Homelessness increasing in Ohio with sharp rise among children and families


    Ohio's homeless rate increased in 2018 for the first time years, according to a U.S. Department of Housing and Urban Development report (WSYX/WTTE)

    For the first time in years, the rate of homelessness in Ohio has increased in 2018, according to a new report, worrying activists and organizations who help people who find themselves homeless.

    Also worrisome, a study done by the Ohio Housing Finance Agency (OHFA) found children are one of the fastest growing homeless populations in Ohio, with minors making up nearly 30 percent of people receiving homeless services in 2017. The OHFA says that's a 53 percent increase since 2012. They say the amount of people using homeless service agencies jumped 20% from 2012.

    There were 10,249 homeless Ohioans in 2018, up 1.5 percent from the previous year, according to a report from the U.S. Department of Housing and Urban Development. But OHFA says they totaled 70,123 people as homeless in 2017.

    The HUD report is based on the Point-in-Time count, which is based on an estimate of homeless people on a night in January. OHFA’s study is based on people who used shelters, supportive housing, and other homeless services in Ohio during a year.

    Bill Faith, executive director of the Coalition on Homelessness and Housing in Ohio, says the rising homeless population is partially caused by the decreasing supply of affordable housing in Ohio.

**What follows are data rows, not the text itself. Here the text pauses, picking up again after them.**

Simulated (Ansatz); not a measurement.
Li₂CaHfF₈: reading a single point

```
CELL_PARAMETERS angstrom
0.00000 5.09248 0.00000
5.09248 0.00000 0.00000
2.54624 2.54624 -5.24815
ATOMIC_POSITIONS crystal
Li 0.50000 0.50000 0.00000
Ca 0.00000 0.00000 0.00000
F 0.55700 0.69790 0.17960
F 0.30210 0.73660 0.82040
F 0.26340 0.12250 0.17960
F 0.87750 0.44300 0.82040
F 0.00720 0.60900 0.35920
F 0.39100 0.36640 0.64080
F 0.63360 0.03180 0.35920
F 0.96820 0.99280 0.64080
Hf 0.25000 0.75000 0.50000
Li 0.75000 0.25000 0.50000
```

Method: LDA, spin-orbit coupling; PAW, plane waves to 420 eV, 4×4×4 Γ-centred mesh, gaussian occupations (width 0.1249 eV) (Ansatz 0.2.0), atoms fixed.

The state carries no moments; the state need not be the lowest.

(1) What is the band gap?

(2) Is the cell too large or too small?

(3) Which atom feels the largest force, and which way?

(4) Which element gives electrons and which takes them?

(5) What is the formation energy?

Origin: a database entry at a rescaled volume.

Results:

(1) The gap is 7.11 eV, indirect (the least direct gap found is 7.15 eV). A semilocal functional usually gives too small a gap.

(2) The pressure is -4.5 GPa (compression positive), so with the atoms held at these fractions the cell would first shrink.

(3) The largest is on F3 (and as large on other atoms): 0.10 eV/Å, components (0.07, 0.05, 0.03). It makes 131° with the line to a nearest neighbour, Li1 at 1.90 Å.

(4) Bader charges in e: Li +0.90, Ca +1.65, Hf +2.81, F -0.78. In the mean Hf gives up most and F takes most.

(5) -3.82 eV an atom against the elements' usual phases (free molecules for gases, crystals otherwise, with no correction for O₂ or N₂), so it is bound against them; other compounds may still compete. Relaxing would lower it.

    “Given the growing gap between rents and incomes, it’s remarkable that homelessness hasn’t risen more dramatically,” he said in a statement. “Communities have managed to minimize the increase by adopting more effective methods to prevent homelessness for at-risk families and quickly restore housing when people lose their homes.”

    As rent goes up. continuing to outpace wages and nearly 400,000 Ohio households are spending over half their income on rent, local homeless agencies won't be able to help those in need if state and federal leaders act, Faith says.

    “Homelessness isn’t inevitable. We know what the solution is: affordable housing. Ohio can take concrete steps to reverse the alarming increase in the number of children and seniors entering the homeless system,” he said.

    The coalition hopes the incoming administration and legislature will expand the Ohio Housing Trust Fund in 2019 to help with services and programs.

    “We commend the focus on improving early childhood education. But we know It’s very difficult for kids who are homeless, living in a car or a shelter, to do well in school without access to stable housing,” Faith added. “The good news is strategies that reduce homelessness also position Ohio to make progress on education and other public policy issues, like health care, child welfare and the economy.”